Friction and normal force on an incline

[sgstudent]

I have an incline A that is very steep reaching a vertical height of h and another one B which is less steep with the same vertical height. So using the work energy theorem: in A, KE+work done against friction=mgh so the work done against friction and initial KE is equal to the gain in gravitational potential energy. In B, KE+work done against friction=mgh also. So again the work done against friction and intial KE is equal to the increase in mgh.

So from this we can say that the work done against friction is equal to each other as in both cases the initial KE is the same as each other. (KE+work done=KE+work done). But in A, the distance is lesser than in B. Since work done=forceXdistance so the friction in A is greater than in B?

And since friction is the coefficient of friction multiplied by the upwards force, since the roughness is assumed to be the same for this example, as A is greater than B and the coefficient is the same so won't A have a greater normal upwards force? Thanks for the help

image:http://postimage.org/image/590thw81f/full/

 

[Nguyen Quang]

You are contradicting yourself. As you have assumed, the frictional force is the same in both cases. As a result, the work done in B would be more than the work done in A because the distance covered by a 'body' sliding down slope A would be less than B, hence, less work is done against friction in A as compared to B.

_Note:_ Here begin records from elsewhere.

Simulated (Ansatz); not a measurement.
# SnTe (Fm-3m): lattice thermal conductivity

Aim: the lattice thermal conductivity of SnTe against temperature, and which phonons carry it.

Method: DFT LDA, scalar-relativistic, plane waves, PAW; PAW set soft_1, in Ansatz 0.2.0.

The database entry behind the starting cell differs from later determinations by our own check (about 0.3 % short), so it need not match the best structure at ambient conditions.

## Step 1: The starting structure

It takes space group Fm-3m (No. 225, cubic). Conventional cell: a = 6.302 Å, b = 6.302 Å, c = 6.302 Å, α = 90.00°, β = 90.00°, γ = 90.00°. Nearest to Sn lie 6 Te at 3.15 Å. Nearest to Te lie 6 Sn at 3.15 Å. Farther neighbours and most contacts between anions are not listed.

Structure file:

By Principle of Conservation of Energy, the final total energy must be equal to the initial total energy. Given that in both cases, the 'body' possesses the same amount of initial Gravitational Potential Energy, the final total energy must be the same. As a result of larger work done against friction in B, the 'body' in A will possesses more Kinetic Energy at the end of the slope.Now, visiting the question about the Normal Force, you can draw out the free-body diagram to see it for yourself. The resultant force of Friction and Normal force should be opposite and of the same magnitude with Weight. What you get would be a larger Normal force in case B.

Hope that helps :)

 

[sgstudent]

You are contradicting yourself. As you have assumed, the frictional force is the same in both cases. As a result, the work done in B would be more than the work done in A because the distance covered by a 'body' sliding down slope A would be less than B, hence, less work is done against friction in A as compared to B.

By Principle of Conservation of Energy, the final total energy must be equal to the initial total energy. Given that in both cases, the 'body' possesses the same amount of initial Gravitational Potential Energy, the final total energy must be the same. As a result of larger work done against friction in B, the 'body' in A will possesses more Kinetic Energy at the end of the slope.Now, visiting the question about the Normal Force, you can draw out the free-body diagram to see it for yourself. The resultant force of Friction and Normal force should be opposite and of the same magnitude with Weight. What you get would be a larger Normal force in case B.

Hope that helps :)

I'm not sure what you mean because in http://www.physicsclassroom.com/mmedia/energy/au.cfm it shows that the work done to bring it up is the same. So KE+work done against =mgh for both cases right?

I didnt say that the friction was the same. I mentioned that the work done against friction is the same. Again you contradict yourself with the normal force. In both examples the normal force is different due to the different angles of inclination as I mentioned in the start. Since friction is μN and N is different the friction cannot be the same?

Is there something wrong with my theory here? Thanks for the help

Hi I also edited the first post to make it clearer.

 

[Nguyen Quang]

I agree with you on the part where KE+work done against =mgh. I did not disagree with it. It adheres to the principle of Conservation of Energy.

I will get this straight. The Normal force and friction force are different in both cases. The work done against friction is also different in both case.

The real problem is that your question does not specify any details on the slope as well as the 'body' in motion. As such, I have to assume one variable to be constant to tell you the exact answer. If you want to consider both variables then there will be no exact answer.

 

[nasu]

If they both start with the same KE, they will not reach the same height, h, due to the friction.
So you have either the same KE and different values of h or same values of h but different initial KEs.
It would be useful for both yourself and people reading your posts, to specify the actual problem, with all conditions. Playing with equations out of context is quite useless and confusing.

 

[haruspex]

in A, KE+work done against friction=mgh

It's not clear which way the block moves. If it starts at the top at rest and slides down then yes, final KE+ work against friction = mgh. But it sounds like it starts at the bottom with some initial KE and comes to rest at the top. In this case friction moves to the other side: initial KE = mgh + work against friction.

so the work done against friction and initial KE is equal to the gain in gravitational potential energy. In B, KE+work done against friction=mgh also. So again the work done against friction and intial KE is equal to the increase in mgh.

So from this we can say that the work done against friction is equal to each other as in both cases the initial KE is the same as each other.

It depends what's the same and what's different in the two set-ups.
If the coefficient of friction is the same and the height is the same, the work done against friction cannot be the same. The normal force varies as cos(θ) (angle of slope to horizontal), so the dynamic friction does too. The distance the force moves, for fixed h, varies as cosec(θ). So the work done must vary as cot(θ). It follows that the change in KE must be different.